Sunday, April 15, 2012

NEXT UP: Hunger Games in the Media

You would have to be living under a rock or in District 13 (doesn't exist...heh...) to have not heard about The Hunger Games. After being a bestselling trilogy, the first book has been made into a box office blockbuster.

I have read the first book and seen the movie, but this post is not a review of either. Instead, I wanted to point out just how this hit boovie (Book + movie! Okay fine, never again.) has became a popular cultural concept and media trademark.

The story is no longer confined to the pages of a book or the big screen. In fact, it has inspired themed weddings, Barbie dolls, and even increased sales of archery equipment.

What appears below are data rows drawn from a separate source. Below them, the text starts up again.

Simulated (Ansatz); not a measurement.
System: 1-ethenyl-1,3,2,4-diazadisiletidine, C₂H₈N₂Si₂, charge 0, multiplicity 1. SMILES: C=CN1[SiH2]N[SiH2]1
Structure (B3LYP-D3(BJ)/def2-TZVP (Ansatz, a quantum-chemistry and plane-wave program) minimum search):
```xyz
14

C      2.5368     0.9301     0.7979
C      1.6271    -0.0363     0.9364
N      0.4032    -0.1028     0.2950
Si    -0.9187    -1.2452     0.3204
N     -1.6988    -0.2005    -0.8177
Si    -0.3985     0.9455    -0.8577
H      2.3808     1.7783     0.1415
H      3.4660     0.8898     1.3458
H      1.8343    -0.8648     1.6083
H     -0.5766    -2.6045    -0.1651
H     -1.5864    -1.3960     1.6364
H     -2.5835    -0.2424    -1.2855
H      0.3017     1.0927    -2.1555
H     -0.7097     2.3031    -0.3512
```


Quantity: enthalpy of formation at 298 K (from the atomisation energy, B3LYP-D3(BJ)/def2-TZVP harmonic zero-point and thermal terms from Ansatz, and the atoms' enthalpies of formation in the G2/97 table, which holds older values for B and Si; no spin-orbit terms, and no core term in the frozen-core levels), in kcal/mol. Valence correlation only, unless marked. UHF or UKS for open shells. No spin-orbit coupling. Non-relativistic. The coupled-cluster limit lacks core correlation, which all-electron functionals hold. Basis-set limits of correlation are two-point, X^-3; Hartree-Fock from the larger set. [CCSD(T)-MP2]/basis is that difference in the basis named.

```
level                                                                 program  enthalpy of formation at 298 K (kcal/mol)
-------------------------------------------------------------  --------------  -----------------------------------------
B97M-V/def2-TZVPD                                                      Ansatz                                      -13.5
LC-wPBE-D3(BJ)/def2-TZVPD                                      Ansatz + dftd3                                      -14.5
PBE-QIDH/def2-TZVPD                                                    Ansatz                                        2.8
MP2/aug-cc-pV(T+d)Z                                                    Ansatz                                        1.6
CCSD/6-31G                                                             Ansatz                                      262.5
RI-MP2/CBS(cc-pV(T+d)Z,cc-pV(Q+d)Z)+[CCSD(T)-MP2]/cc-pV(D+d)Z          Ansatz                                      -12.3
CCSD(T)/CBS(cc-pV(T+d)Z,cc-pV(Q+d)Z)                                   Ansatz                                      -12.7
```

Katniss Barbie doll (Source) 

When perusing my NYTimes.com homepage, I noticed Hunger Games mentioned three times in front page headlines. The shout-outs were not just limited to the entertainment section, either. In addition to the expected "'Hunger Games' Wins Box Office Again" article, there was "Bridal Hunger Games: Losing Weight in Time for the Wedding" in the health section and "'Hunger Games' Parenting" in the opinion section.


I became curious about whether other news sites mentioned "Hunger Games" in their headlines. I checked out the top 15 most popular news websites (determined here) to see how many times "Hunger Games" was mentioned on a homepage headline and came up with the following results:


Two thirds of the websites had at least one headline mentioning "Hunger Games." Not bad for a concept that was originally shrugged off as just another children's story.

So is this popularity excessive? Has The Hunger Games received more media attention than it deserves? As a public relations major, I think it's great that the story has gotten so much coverage. Reporters are turning the title into a mainstream phrase and creating witty analogies for it across a variety of topics. It seems these mentions are not directly the work of a publicist's efforts. Rather, the story has generated its own PR in a way. That is often a publicist's dream.

What do you think? Are you tired of hearing about The Hunger Games?